Skip to content

AKS Provisioning UX — Remaining items (Server-side persistence, cross-tab sync, cancel-with-partial)

Follow-up to P3 addressing the three items explicitly deferred in that change.

Motivation

After P3 shipped, three deferred items remained:

  1. localStorage was per-browser only. A user who provisioned from their laptop and reopened the dashboard from a tablet had no idea the previous attempt had failed — the localStorage slot lived only on the originating browser.
  2. No cross-tab sync. A failure surfaced in Tab A was invisible in Tab B until a manual refresh.
  3. Cancel left no path to the partial cluster. When the user cancelled mid-arm_create_or_update, the Azure cluster resource may have already been created. The error card said "cancelled before it finished" but the user had to dig through the Azure portal to find and delete it.

User-facing change

1. Server-side "Last attempt failed" (R-1)

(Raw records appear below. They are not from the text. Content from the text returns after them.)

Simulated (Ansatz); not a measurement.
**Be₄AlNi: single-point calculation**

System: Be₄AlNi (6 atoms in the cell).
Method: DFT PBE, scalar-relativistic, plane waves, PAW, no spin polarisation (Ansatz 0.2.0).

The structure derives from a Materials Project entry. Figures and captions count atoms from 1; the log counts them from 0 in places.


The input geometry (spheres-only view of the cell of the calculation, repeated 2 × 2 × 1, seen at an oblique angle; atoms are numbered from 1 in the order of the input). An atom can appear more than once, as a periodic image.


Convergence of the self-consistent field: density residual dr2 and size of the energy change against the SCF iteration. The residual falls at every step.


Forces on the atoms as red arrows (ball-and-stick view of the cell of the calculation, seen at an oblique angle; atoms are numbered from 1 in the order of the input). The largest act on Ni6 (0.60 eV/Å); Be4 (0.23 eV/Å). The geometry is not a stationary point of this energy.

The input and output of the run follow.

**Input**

  • The dashboard now also fetches GET /api/aks/recent-failed-provisions? hours=24&limit=1 on mount and uses the returned row as the authoritative source for the "Last attempt failed" banner.
  • localStorage stays as the local fallback (still hydrated synchronously so the banner appears instantly on reload, then upgraded by the server response when it lands).
  • Backend writes a JobState row with type="aks_provision" at enqueue time (previously the row was missing and every state update silently no-op'd against the table). task_id is stamped in a second update() call after _safe_delay returns so ownership lookups by task id (cancel + /api/tasks/{id}) resolve.
  • Cross-browser: failure on the laptop now appears on the tablet on next dashboard load (within 24 h).

2. Cross-tab sync (R-2)

  • The dashboard listens to the storage event on elb_last_failed_provision_v1. A save (or clear() from a failed-then-succeeded tab) in any other tab propagates the new state into the current tab without a manual refresh.
  • When a cancel lands after the ARM cluster resource was already visible (the task had published cluster_state at least once), the error card now renders an Open cluster in Azure portal action styled in the warning accent. Hover tooltip: "The cluster create may have started on Azure even though the task was cancelled — verify in the portal and delete if needed."
  • Surfaced in both the dashboard error card and the modal error card (which use the same ProvisionErrorCard component).

API / IaC diff

Backend

  • NEW api/routes/aks/recent_failures.pyGET /api/aks/recent-failed-provisions?hours=24&limit=10:
  • Uses JobStateRepository.list_for_owner (existing method) and filters in-process by type=="aks_provision" + status=="failed"
    • freshness window. Filters in memory instead of adding a new repository method to keep the blast radius small.
  • degraded=true on list_for_owner failure with empty jobs[] instead of 500.
  • Bounded at limit ≤ 20, freshness ≤ 168 h (one week).
  • Pulls region from the payload column (the summary select drops it); 200-row upstream limit keeps the per-row payload cost bounded.
  • MODIFIED api/routes/aks/provision.py — now creates a JobState(type="aks_provision", status="queued", owner_oid=caller, payload={...cluster context...}) before enqueuing the Celery task, then update(task_id=result.id) after enqueue. Both writes are best-effort; route never 500s on state-repo failure.
  • MODIFIED api/routes/aks/__init__.py — registers the new recent_failures router (above lifecycle/ openapi).
  • NEW api/tests/test_aks_recent_failed_provisions.py — 4 tests: filters to type+status+freshness, newest-first ordering, degraded payload on repo failure, limit=1 cap.

Frontend

  • MODIFIED web/src/api/aks.ts — adds AksRecentFailedProvision, AksRecentFailedProvisionsResponse types and aksApi.recentFailedProvisions(hours, limit).
  • MODIFIED web/src/components/cards/ClusterCard/ClusterCard.tsx — mount effect now hydrates lastFailed from both localStorage (sync, instant) and the server endpoint (async, authoritative). The server row wins when it is strictly newer than the local snapshot. A second effect listens to window.addEventListener("storage") for cross-tab sync on the same key.
  • MODIFIED web/src/components/cards/ClusterCard/ProvisionErrorCard.tsx — new extraPortalUrl / extraPortalLabel props that render a warning-accented action button alongside the classifier-generated actions. Defaults the label to "Open cluster in Azure portal" so the common case (cancelled-mid-create) reads naturally.
  • MODIFIED web/src/components/cards/ClusterCard/ProvisionModal.tsx and web/src/components/cards/ClusterCard/ClusterCard.tsx — both wire extraPortalUrl from prov.taskProgress?.portal_url whenever provError contains "cancelled". The taskProgress payload already carried the portal URL from the P0+P1+P2 change; we just surface it more prominently here.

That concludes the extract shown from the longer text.